Houston oilman Oscar Wyatt, Jr., faces 18 to 24 months in prison and an $11 million fine when he is sentenced on November 27th in New York. Wyatt would report to prison by January 22nd. The 83-year-old pleaded guilty Monday to charges that he paid kickbacks to Iraqi officials to illegally win contracts connected to the United Nations Oil-for-Food program. He told the judge in Manhattan that he agreed in December 2001 to advise others to pay a surcharge into an Iraqi account in Jordan in violation of a rule calling for no direct payments to Iraq. Wyatt cited his age in choosing to plead guilty. He faced up to 20 years in prison if convicted at trial. The plea came on the 12th day of trial, after a weekend of negotiations with the government. The U.N. Oil-for-Food program was set up to finance Iraqi imports of necessities, but Iraqi officials began demanding surcharges in return for contracts to buy Iraqi oil. During the trial, Wyatt's defense lawyers spoke of his successful negotiations allowing him to personally fly out 24 American hostages being held as "human shields" by Saddam Hussein's government in 1990.
Enron Creditors Recovery Corporation has made its 18th distribution to creditors with another $1.7 billion payout. The company, which changed its name from Enron last March, has distributed $13.2 billion to creditors since emerging from bankruptcy in 2004—about 36 cents on the dollar. The payouts follow asset sales and gains through bankruptcy-related litigation and settlements with several banks and brokerages. So far, nine have settled, including JPMorgan Chase, Barclay's and Merrill Lynch, for a total of $971 million. Citigroup and Deutsche Bank chose to go to trial in April.
Here's another piece of the puzzle indicating how tough August was for the housing industry. The National Association of Realtors says its Pending Home Sales Index fell 6.5 percent in August. The indicator, meant to forecast sales over the following two months, was down nearly 22 percent from year-earlier levels. In August, the credit crunch roiled financial markets, prompting intervention by the Federal Reserve. The trade group says a separate check finds that more than ten percent of sales contracts fell through at the last minute, often because of canceled loan commitments.
The automakers are reporting their monthly sales results for September. Ford says U.S. sales dropped 21 percent last month, hurt by deep cuts in sales to rental agencies. At the same time, Toyota saw a drop of four percent. General Motors says sales were flat, helped by its new lineup of pickups as well as the new Cadillac CTS. Honda's U.S. sales rose more than nine percent. Analysts have said that a drop in Toyota sales usually is a sign of a bad month for all automakers since the company had been showing increases during most months.
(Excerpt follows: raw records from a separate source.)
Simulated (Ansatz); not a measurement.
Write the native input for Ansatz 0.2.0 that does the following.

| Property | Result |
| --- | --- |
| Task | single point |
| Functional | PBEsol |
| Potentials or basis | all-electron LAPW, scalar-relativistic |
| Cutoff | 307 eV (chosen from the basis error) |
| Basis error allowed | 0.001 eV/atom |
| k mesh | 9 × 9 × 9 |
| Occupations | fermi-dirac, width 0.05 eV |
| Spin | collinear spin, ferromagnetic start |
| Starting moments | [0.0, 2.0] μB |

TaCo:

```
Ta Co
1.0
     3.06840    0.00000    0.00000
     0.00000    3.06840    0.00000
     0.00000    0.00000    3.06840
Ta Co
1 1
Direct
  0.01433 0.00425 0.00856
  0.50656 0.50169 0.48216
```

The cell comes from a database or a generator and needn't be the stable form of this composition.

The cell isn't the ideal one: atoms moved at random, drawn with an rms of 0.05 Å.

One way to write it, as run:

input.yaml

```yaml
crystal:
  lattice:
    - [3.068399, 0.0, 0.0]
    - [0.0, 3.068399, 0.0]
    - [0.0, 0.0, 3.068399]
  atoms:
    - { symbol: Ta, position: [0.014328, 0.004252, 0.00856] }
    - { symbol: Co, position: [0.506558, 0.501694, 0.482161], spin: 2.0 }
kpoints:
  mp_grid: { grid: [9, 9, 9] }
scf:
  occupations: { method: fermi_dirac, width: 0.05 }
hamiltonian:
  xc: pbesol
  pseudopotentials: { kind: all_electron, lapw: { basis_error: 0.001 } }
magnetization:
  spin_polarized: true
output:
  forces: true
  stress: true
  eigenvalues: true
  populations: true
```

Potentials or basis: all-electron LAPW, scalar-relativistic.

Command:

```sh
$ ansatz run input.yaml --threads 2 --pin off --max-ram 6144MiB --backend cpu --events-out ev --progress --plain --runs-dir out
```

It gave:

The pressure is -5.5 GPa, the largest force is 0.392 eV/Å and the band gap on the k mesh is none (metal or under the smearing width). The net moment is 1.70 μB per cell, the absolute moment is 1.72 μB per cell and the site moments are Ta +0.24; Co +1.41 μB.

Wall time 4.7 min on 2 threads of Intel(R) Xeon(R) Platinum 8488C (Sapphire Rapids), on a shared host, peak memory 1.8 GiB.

The U.S. Coast Guard boarded a ship in Port Arthur to see whether it was the source of a large oil spill off the Puerto Rican coast. The 10,000-gallon spill slicked Puerto Rico's southwestern shore in August. Agents boarded the Genmar Progress last week in Port Arthur. The ship is owned by New York-based General Maritime Corporation, and the Coast Guard suspects it of involvement in the spill. A General Maritime spokesman says the company's cooperating with authorities and has sent a team to help with the cleanup. The spokesman notes that it hasn't been determined that the Genmar Progress is definitely to blame for the spill. The Coast Guard says that the company would have to pay three times the cleanup cost if found responsible. The U.S. Attorney's Office would then decide whether to launch a criminal case for violation of environmental laws.